Slow S-wave velocities in the deep mantle have been used to argue for the presence of hydrous silicate melts. Small degree partial melts could potentially be formed due to a reduction in the H₂O storage capacity of mantle minerals due to pressure induced phase transitions or as a result of redox processes. Hydrous melt layers could accumulate at certain depths in the mantle due to neutral buoyancy. Water concentrations in the ambient mantle are at most likely to lead to only small degrees of melting. Such incipient melts would be in equilibrium with a peridotite assemblage containing minerals that would be practically identical in major elements as the unmelted assemblage. The compositions of such melts are important because their water contents constrain the relationship between melt fraction and the bulk water content. Furthermore, the water content and the iron content would mainly determine their buoyancy. To assess if neutrally buoyant small degree hydrous melt layers exist in the mantle and to determine how much water would need to be present to create them requires experimental determination of their compositions.

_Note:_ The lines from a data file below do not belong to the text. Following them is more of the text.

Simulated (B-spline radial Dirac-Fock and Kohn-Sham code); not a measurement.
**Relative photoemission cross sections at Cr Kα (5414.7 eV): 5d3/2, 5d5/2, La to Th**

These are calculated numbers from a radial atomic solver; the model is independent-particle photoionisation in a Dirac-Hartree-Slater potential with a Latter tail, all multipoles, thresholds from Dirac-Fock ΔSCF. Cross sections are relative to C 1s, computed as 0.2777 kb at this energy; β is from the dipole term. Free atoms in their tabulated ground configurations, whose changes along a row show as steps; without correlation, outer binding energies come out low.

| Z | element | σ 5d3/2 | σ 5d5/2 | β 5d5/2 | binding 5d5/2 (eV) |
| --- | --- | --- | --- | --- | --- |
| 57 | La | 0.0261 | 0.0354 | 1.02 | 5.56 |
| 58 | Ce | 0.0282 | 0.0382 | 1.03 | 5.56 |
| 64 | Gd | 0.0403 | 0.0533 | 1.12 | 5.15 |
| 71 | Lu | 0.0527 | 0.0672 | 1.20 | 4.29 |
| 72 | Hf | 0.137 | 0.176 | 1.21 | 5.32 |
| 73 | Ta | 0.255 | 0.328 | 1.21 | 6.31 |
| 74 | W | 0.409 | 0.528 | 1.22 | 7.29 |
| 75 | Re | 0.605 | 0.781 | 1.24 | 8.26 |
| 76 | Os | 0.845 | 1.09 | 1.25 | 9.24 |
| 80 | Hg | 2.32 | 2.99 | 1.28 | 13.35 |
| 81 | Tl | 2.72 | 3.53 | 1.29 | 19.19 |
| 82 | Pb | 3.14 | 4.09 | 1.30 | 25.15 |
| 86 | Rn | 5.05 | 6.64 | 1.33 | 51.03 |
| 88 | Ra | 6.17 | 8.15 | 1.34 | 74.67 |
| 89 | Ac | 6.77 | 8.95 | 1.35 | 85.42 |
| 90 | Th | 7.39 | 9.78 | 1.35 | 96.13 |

Determining the chemical composition of low degree melts and particularly their water contents is experimentally very challenging. At pressures higher than 2 GPa melts no longer quench to form glasses and can therefore not be analyzed to determine water contents. Small melt fractions are very hard to analyze due to their very small volume and due to modification through reaction with solid phases during quenching. One way to overcome these problems and produce an analyzable portion of incipient melt composition is by performing sandwich experiments. In this method an initial first guess melt composition is equilibrated with a sub-equal proportion of peridotite. The resulting melt is then re- equilibrated with peridotite in a series of iterative experiments until a composition is obtained that is in equilibrium with the entire peridotite assemblage.

We have used this procedure to determine the compositions of incipient melts at depths equivalent to around 200 and 400 km in the mantle at adiabatic temperatures. The sandwich technique has to be modified in a number of ways when used at very high pressures, mainly to ensure that water contents can be accurately determined through mass balance. The resulting melts have affinities with the major classes of kimberlite magmas and their compositions can be used to assess their buoyancy in the deep mantle.